Bloomberg News

Newspapers Lose $10 Dollars in Print for Every Digital $1

March 19, 2012

U.S. newspapers lost $10 in print advertising revenue last year for every $1 they gained online, a deeper loss than in 2010, as competition from Internet companies increases, a study by Pew Research Center found.

Newspaper revenues declined more sharply last year than in 2010 when publishers lost $7 in print advertising for every $1 generated from online outlets, according to Pew’s study entitled “State of the News Media,” which is published today.

“They’re continuing to lose ground to tech intermediaries,” such as Google Inc. and Facebook Inc. (FB) as well as to Apple Inc. (AAPL) and Internet retailer Amazon.com Inc. (AMZN), said Tom Rosenstiel, director of Pew’s Project for Excellence in Journalism, in a telephone interview. “The news industry has been fundamentally disadvantaged in this area,” he said.

The industry, suffering declines in print advertising, hasn’t been able to make up for those losses with digital revenue. Washington-based Pew’s study follows last week’s report from the Newspaper Association of America that revealed total newspaper ad revenue dropped 7.3 percent to $23.9 billion in 2011 from the previous year.

While online advertising among news groups increased by about $207 million, print advertising revenue declined by around $2.1 billion, Pew said.

Personalized Data

Newspaper groups have failed to capitalize on the volume of personalized data available online in the face of increased competition from companies including Google (GOOG) and Facebook, which are selling advertising targeted to consumers based on their interests and demographics, typically at higher ad rates, Rosenstiel said.

Newspapers have slowly shifted their businesses online, led in part by the recent success of New York Times Co. (NYT)’s plan to charge readers for access to its newspapers’ websites. Pew’s study estimates as many as 100 newspapers are expected to offer a digital subscription model in the coming months.

Times Co. has about 406,000 paying subscribers to its websites, including those for its namesake paper as well as the Boston Globe and International Herald Tribune.

The Los Angeles Times, owned by Tribune Co., began charging for access to its website last month. Gannett Co. (GCI) said it would move 81 of its daily newspapers to an online paid model before the end of the year, with the exception of its flagship newspaper, USA Today.

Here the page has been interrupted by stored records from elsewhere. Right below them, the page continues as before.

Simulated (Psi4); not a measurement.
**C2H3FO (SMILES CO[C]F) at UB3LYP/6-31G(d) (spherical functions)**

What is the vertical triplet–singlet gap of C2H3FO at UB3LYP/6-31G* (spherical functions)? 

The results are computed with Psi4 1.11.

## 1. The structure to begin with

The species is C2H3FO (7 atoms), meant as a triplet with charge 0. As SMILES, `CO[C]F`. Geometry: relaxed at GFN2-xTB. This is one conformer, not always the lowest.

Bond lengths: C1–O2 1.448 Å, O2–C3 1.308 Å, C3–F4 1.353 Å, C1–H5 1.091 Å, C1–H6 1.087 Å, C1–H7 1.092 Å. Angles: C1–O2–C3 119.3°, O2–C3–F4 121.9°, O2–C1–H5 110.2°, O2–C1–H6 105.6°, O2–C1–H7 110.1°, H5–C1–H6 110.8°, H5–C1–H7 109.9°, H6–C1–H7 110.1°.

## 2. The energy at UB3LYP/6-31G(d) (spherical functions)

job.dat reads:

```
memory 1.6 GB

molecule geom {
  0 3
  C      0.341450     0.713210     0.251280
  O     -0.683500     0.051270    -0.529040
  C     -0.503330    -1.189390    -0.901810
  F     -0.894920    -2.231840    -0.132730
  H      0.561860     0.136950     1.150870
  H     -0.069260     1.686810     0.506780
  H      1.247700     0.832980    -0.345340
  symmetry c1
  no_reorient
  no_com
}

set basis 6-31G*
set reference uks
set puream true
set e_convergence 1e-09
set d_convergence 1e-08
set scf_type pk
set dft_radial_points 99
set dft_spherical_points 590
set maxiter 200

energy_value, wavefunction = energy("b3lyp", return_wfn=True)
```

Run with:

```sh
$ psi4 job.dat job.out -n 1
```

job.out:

“A growing number of executives predict that in five years many newspapers will offer a print home-delivered newspaper only on Sunday,” Pew’s report said.

News groups may consider business models similar to those of Thomson Reuters Corp. (TRI) and Bloomberg LP, Rosenstiel said. They may also consider becoming partners with data-driven companies such as Google and Facebook, he said.

Bloomberg LP, the parent of Bloomberg News, competes with Thomson Reuters in selling financial and legal information and trading systems.